Jaideep MazumdarApr 05, 2022, 06:07 PM | Updated 06:05 PM IST
A rickshaw-puller in Kolkata (Wikimedia Commons)

A rickshaw-puller in Kolkata (Wikimedia Commons)


Bengal chief minister Mamata Banerjee attracted ridicule Monday (April 4) when she said that India's financial health is worse than Sri Lanka's.

Banerjee, known for hyperbole, based her contention on the rising prices of petroleum products in the country. Her comparison between the economies of India and Sri Lanka got her considerable flak from other parties and was dismissed as ‘Mamataspeak’ by most politicians.

But what the Bengal chief minister has conveniently overlooked is the financial condition that her own state is in. Bengal’s debt burden will balloon to Rs six lakh crore by the end of this financial year. And the state’s revenue deficit will stand at more than Rs 53,000 crore by March-end next year.

Bengal’s outstanding debt burden, which stood at Rs 1.92 thousand crore when Banerjee came to power in 2011, had gone up by more than 205 percent over the last eleven years. All because, say economists, of her financial mismanagement, populism and propensity to hand out doles for immediate and narrow political gains.

Bengal’s principal sources of revenue are excise tax and levies on petroleum products. Since it is a consuming state, and not a manufacturing one, Bengal gets huge GST returns and that is how it has kept itself going till now.

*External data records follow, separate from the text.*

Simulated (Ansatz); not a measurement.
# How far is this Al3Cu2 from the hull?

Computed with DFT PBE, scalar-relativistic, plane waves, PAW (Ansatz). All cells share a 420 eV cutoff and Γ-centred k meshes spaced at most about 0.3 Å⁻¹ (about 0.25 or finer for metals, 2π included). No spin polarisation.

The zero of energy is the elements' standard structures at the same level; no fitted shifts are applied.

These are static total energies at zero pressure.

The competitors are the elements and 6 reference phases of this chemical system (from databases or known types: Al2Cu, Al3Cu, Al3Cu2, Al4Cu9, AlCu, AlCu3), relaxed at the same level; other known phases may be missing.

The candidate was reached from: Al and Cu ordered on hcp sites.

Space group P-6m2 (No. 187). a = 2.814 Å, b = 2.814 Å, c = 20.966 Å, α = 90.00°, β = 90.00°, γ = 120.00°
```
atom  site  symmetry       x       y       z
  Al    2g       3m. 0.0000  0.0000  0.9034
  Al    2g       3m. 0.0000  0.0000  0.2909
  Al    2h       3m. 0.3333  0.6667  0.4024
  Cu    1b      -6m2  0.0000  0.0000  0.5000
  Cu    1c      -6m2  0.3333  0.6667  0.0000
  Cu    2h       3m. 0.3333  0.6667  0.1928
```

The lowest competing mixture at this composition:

But the spiralling debt burden, fuelled by huge market borrowings, has brought Bengal on the brink of a financial crisis of unimaginable proportions. State finance minister Chandrima Bhattacharya said in her budget speech last month that Bengal will raise Rs 73,000 crore from the open market this financial year to service its debt and meet its expenses.

The catastrophic condition of Bengal’s finances prevented the Mamata Banerjee government from announcing any new welfare measures or fresh cash doles in this year’s budget. Not that the state needs to--elections are another four years away and populism can be put on hold till then--but this in itself provides a strong indication of the Sri Lanka-type financial crisis that Bengal is on the brink of.

Bengal’s debt burden will increase by Rs 57,605 crore between March 2022 and March 2023. The state’s revenue deficit will increase by more than Rs 20,468 crore within this period to stand at Rs 53,431.76 crore at the end of the current fiscal.

When she took over the reins of Bengal, Banerjee raised the issue of the debt burden that she inherited from the Left. She demanded a moratorium on debt repayment, and a generous special economic package from the Union Government. New Delhi refused, and that was one of the early reasons from Banerjee adopting a combative stand with the Centre.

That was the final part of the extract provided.